The squad car video shows Dean approaching the car with his gun drawn, and briefly training the gun at Dean, until Dean's calm explanation of who he was prompted Gilbertson to holster the weapon.
Dean says the officer's common sense should have kicked in, with other volunteer firefighters arriving in their cars at the same time to respond to the fire. Dean also claims his verified license plates, coupled with differences between his car's features and that of the suspected police imposter, should have led to restraint from the officer.
Dean says Oregon police supervisors determined Gilbertson acted appropriately in treating the situation as a high risk traffic stop.
Brooklyn fire chief Phil Mortensen contests that determination, saying the officer's use of the gun was uncalled for and dangerous.

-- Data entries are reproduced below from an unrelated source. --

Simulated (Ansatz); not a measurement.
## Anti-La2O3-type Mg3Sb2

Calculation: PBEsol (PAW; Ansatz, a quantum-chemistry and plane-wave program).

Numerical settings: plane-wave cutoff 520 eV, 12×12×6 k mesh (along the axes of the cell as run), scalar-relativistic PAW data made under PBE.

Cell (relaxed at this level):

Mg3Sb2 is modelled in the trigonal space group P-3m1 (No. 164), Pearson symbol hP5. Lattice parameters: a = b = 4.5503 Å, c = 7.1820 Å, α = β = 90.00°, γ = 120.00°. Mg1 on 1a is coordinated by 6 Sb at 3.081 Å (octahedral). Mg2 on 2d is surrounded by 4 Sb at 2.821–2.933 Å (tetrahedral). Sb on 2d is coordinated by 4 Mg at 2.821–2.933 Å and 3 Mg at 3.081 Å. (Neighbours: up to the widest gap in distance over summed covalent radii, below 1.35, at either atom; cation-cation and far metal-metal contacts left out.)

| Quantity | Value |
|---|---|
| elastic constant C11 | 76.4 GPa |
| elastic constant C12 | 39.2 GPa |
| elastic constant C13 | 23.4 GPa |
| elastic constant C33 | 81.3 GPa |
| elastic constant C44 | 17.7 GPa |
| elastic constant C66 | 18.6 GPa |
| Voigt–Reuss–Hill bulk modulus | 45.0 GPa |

Oregon police officials provided 27 News with the squad car videotape, but police and village officials have yet to respond to several requests from 27 News for comment.
Dean received a citation for failure to yield. Dean contests a determination from Oregon police officials that Dean did not exercise due care in responding to the potential emergency.
Mortensen says his volunteers are directed to go no more than ten miles per hour over speed limits, and both Mortensen and Dean say it's possible Dean's speed during the response may have been excessive.
The squad car video shows Dean obeyed the officer's orders to remain in the car after initially stepping out.
Dean tells 27 News he believes Gilbertson displayed "tunnel vision," and worries whether Gilbertson would have opened fire if Dean had ignored the police commands and hurried to get to his post on the fire engine.
Dean maintains his legal claim was his only recourse after the internal investigation absolved Gilbertson, and insists his effort is not about money, but accountability.